Adjudication Scheme Trial for Professional Negligence Claims

Industry News

Professionals do inevitably make mistakes from time to time (really!) but the costs of pursuing a claim can be prohibitive and the process can be frustratingly slow. The Courts recognise this and a pilot scheme for Adjudication in Professional Negligence Disputes was launched in February 2015.  This scheme has now been relaunched in May 2016 in a much expanded version.  The main changes concern the availability of the schemes to include a wider range of professionals and the removal of the limit on the value of the dispute which had been fixed at £100,000.

Property practitioners will be familiar with adjudication since its conception in 1996 which has allowed parties to resolve disputes without recourse to litigation or arbitration. Whilst they can still resort to these processes, in a very large number of cases the parties are content to accept the decision of the adjudicator.  This is much faster and much cheaper than litigation and it is hoped that the same success will be experienced in the professional negligence sphere.

The adjudication scheme sits with other forms of alternative dispute resolution such as mediation. It can be instigated as part of the Pre-action Protocol in professional negligence disputes or indeed after proceedings have been commenced. Although the process is voluntary, as with mediation, it is expected that the Courts will take a dim view of those who unreasonably refuse to engage in the process and, as has been the case with mediation, possibly to look to impose a costs sanction against parties who refuse.  It certainly has the potential to alter the landscape for professional negligence disputes.

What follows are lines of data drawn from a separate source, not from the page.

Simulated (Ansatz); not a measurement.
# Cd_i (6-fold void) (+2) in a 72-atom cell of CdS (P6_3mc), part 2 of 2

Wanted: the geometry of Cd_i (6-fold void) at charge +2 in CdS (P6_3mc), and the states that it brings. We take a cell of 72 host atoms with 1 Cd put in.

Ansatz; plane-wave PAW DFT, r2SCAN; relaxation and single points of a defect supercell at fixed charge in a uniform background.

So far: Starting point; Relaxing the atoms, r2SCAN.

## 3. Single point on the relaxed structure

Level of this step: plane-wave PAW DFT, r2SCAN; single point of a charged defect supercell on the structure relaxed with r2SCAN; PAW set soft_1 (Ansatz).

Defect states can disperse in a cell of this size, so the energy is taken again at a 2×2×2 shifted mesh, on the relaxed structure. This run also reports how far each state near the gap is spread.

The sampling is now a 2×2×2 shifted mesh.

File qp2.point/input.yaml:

  • The adjudication process is consensual. It involves the parties simply filing a notice with the Court requesting the appointment of an adjudicator or providing details of a named adjudicator. The adjudicator is then appointed and within 5 working days of his appointment directions will be given for the exchange of witness evidence and/or submissions so that a decision can be provided to the parties in writing within 56 days of his appointment.
  •  The important distinction with, say, mediation, is that the decision of the adjudicator is binding and stands unless and until the dispute is determined in legal proceedings by arbitration or by agreement. Alternatively, the parties can go one step further by agreeing that the adjudicator’s decision is final.
  • Any sum awarded by the adjudicator is payable within 21 days and can be enforced by way of an application for summary judgment which can only be defeated if there is a jurisdictional challenge or procedural unfairness. It will not be a defence that the adjudicator erred in fact or law. Importantly, even if the parties have agreed that there is a right to deal with the case in subsequent proceedings the losing party on the adjudication must pay in the meantime.
  • The parties will be jointly liable for the adjudicator’s costs which will be within a set limit – but the adjudicator will have the power to require that the losing party pays all or most of his costs.
  • All documents produced for the adjudication, all statements made during its conduct, and the decision will be private and confidential in the same way that such information remains confidential in the course of a mediation save that the decision will cease to be confidential within 21 days of its release to the parties or in the context of any enforcement of the decision.
  • In the event that the parties have agreed to be bound by the adjudicator’s decision until the dispute is finally determined in subsequent proceedings all documents produced for the purposes of the adjudication, all statements made during its conduct and the decision itself may be disclosed in subsequent legal proceedings or arbitration.